DisVis-based filtering of contacts from co-evolution data (or other sources)
Here you can find the dataset described in the manuscript: Improving the Quality of Co-evolution Intermolecular Contact Prediction with DisVis Siri Camee van Keulen, Alexandre M.J.J. Bonvin
The content of this Github repository can be downloaded in its entirety from Zenodo:
In this repository you can find 26 directories for each complex in the dataset. The name of each directory is composed of the PDB ID, the Green ID (see manuscript) and the number of true contacts within the top 10 according to Green et al. [1].
PDBID_GreenID_contacts (e.g. 1FM0_allpdb0609_6)

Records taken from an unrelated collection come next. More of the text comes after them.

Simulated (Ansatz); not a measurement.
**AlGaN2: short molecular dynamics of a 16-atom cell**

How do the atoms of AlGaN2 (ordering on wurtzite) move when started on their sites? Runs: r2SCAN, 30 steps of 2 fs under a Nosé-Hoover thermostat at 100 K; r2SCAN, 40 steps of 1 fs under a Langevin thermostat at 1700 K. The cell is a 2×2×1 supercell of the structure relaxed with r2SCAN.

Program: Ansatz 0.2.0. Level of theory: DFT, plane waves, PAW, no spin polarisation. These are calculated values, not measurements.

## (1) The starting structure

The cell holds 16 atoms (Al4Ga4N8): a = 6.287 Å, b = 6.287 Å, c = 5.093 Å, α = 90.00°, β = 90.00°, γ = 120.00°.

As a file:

│ GreenID_contacts_pdb_disvis_top20_10A.txt
│
└─── ana_scripts
│
└─── p1_coevol_20restraints_0%
│
└─── p2_coevol_20restraints_50%
|
└─── p3_coevol_10restraints_0%
|
└─── p4_disvis_10restraints_0%
|
└─── p5_coevol_10restraints_50%
|
└─── p6_disvis_10restraints_50%
|
└─── p7_coevol_5restraints_0%
|
└─── p8_disvis_5restraints_0%
|
└─── p9_disvis_20restraints_zscore_lt0_5_50%
|
└─── p10_disvis_20restraints_zscore_lt1_50%
In each complex folder, 10 directories and one file can be found. In this file (GreenID_contacts_pdb_disvis_top20_10A.txt) the top 20 contacts (excluding unresolved residue contacts) are described according to DisVis format.
DisVis Format Example
A 53 CA B 11 CA 0 10
Here a contact is described between the CA atom of residue 53 of chain A and the CA atom of residue 11 of chain B. The lower bound is 0 Angstrom and the upper bound is 10 Angstrom.
This file can be used together with the pdb files of the complex on the DisVis webserver [2] to calculate the z-score for each contact. The pdb files of each complex can be found in every protocol folder in the complex directory and are named by combining the GreenID, the number of true contacts within the top 10 according to Green et al. [1] and the chain ID (e.g. allpdb0609_6_A.pdb
). Both pdb files for chain A and chain B are required to run the DisVis calculation.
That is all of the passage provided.